Free homotopy of a closed curve must be a closed curve

Question

I'm reading a textbook on differential geometry and the author proceeds to define a weaker version of homotopy.

Two continuous curves $c_0, c_1: [a,b] \to U \subseteq \mathbb{R}^n$ with the same endpoints are homotopic if there exists a continuous map $H: [a,b] \times [0,1] \to U$ such that $H(s,0) = c_0(s), H(s,1)=c_1(s)$ and $H(a,t) = c_0(a), H(b,t) = c_0(b).$ If the last condition is dropped, we say $H$ is a free homotopy.

A proof of line integral invariance under homotopy proceeds and at the end the author says

If $c_0, c_1$ are closed curves ($c_0(a) = c_0(b), c_1(a) = c_1(b)$) that are freely homotopic, then $H(a,t), H(b,t)$ are equal curves.

This is equivalent to every curve in the free homotopy being closed, but I don't see why this has to be true. In fact, why can't we slightly open a loop and then shrink it to a point? There has to be some continuity problem with what I'm imagining since in the case of a simple loop around the origin, this contradicts the fact that $\mathbb{R}^2 \setminus \{0\}$ is not simply connected. In fact, I didn't even think about this issue until reading through the book caused me to imagine it.

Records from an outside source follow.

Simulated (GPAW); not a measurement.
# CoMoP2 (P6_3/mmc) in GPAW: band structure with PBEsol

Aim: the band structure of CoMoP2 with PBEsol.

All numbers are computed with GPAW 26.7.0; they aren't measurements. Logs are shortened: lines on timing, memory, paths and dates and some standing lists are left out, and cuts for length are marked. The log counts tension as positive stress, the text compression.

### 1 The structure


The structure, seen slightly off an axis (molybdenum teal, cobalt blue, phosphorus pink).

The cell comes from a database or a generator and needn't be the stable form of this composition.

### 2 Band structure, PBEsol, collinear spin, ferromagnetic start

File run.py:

The continuity issue must be very subtle since the partial derivatives (with respect to $s, t$) exist and are continuous in the example of slightly opening a loop. I suspect that letting $(s,t)$ approach $(a, 0)$ from different directions will seal the deal. With that in mind, how do I go back and prove $c_t(s) = H(s,t)$ is a closed curve for all $t$?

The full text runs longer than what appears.